Information Security and Privacy: SEC Regulation S-P
Quick Answer
SEC Regulation S-P implements the Gramm-Leach-Bliley Act for broker-dealers, investment advisers, and registered investment companies. It protects nonpublic personal information (NPI) via three required notices (initial, opt-out, annual), the Safeguards Rule requiring written security policies and procedures, and the Disposal Rule governing secure destruction of consumer information. Certain disclosures fall under exceptions that bypass the opt-out right.
Once the firm has collected a customer's identifying information, tax status, and investment history, it holds data the customer never intended to share with the outside world. SEC Regulation S-P (17 CFR Part 248) sets the federal rules for how broker-dealers (BDs), investment advisers, and registered investment companies handle that nonpublic personal information (NPI).
Reg S-P implements Title V of the Gramm-Leach-Bliley Act (GLBA) for SEC registrants.
Who and what does SEC Regulation S-P cover?
Subject Firms
- SEC-registered broker-dealers
- SEC-registered investment advisers
- Registered investment companies
Subject Information: Nonpublic Personal Information (NPI)
NPI includes:
- Information the customer provides: name, address, SSN, income, account balances
- Information derived from the customer relationship: transaction history, recommendations, holdings
- Any publicly unavailable financial information linked to the customer
Who Is Protected
| Status | Definition |
|---|---|
| Consumer | An individual who obtains a financial product or service for personal, family, or household purposes (even a one-off inquiry may create consumer status) |
| Customer | A consumer with an ongoing (continuing) relationship with the firm (for example, an account) |
Exam Tip: Gotchas
- Reg S-P protects consumers AND customers, but the timing of notices differs. Every customer is a consumer; not every consumer is a customer. A person who asks for a quote and walks away is a consumer; a person who opens an account is a customer.

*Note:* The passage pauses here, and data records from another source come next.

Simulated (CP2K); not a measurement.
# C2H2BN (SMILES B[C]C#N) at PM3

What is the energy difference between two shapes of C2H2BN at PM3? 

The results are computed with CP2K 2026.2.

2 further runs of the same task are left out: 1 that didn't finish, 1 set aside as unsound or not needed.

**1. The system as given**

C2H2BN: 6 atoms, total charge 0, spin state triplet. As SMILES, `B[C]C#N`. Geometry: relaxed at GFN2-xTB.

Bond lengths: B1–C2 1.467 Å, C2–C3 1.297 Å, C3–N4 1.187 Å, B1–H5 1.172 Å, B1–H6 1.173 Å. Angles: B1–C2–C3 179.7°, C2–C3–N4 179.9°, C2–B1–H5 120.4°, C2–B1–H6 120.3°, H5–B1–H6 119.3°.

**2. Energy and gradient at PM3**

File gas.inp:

What are the three notices required under Regulation S-P?
Reg S-P requires three distinct notices.
1. Initial Privacy Notice
- Delivered to a customer before establishing the customer relationship (at or before account opening)
- Delivered to a non-customer consumer before disclosing NPI to a nonaffiliated third party
The initial notice must describe:
- Categories of NPI collected
- Categories of NPI disclosed and the categories of affiliates and nonaffiliated third parties to whom it is disclosed
- Categories of NPI disclosed about former customers
- The opt-out right and a reasonable means to opt out
- Policies and practices for protecting the confidentiality and security of NPI
2. Opt-Out Notice
Before disclosing NPI to a nonaffiliated third party, the firm must:
- Provide a clear and conspicuous opt-out notice (may be combined with the initial notice)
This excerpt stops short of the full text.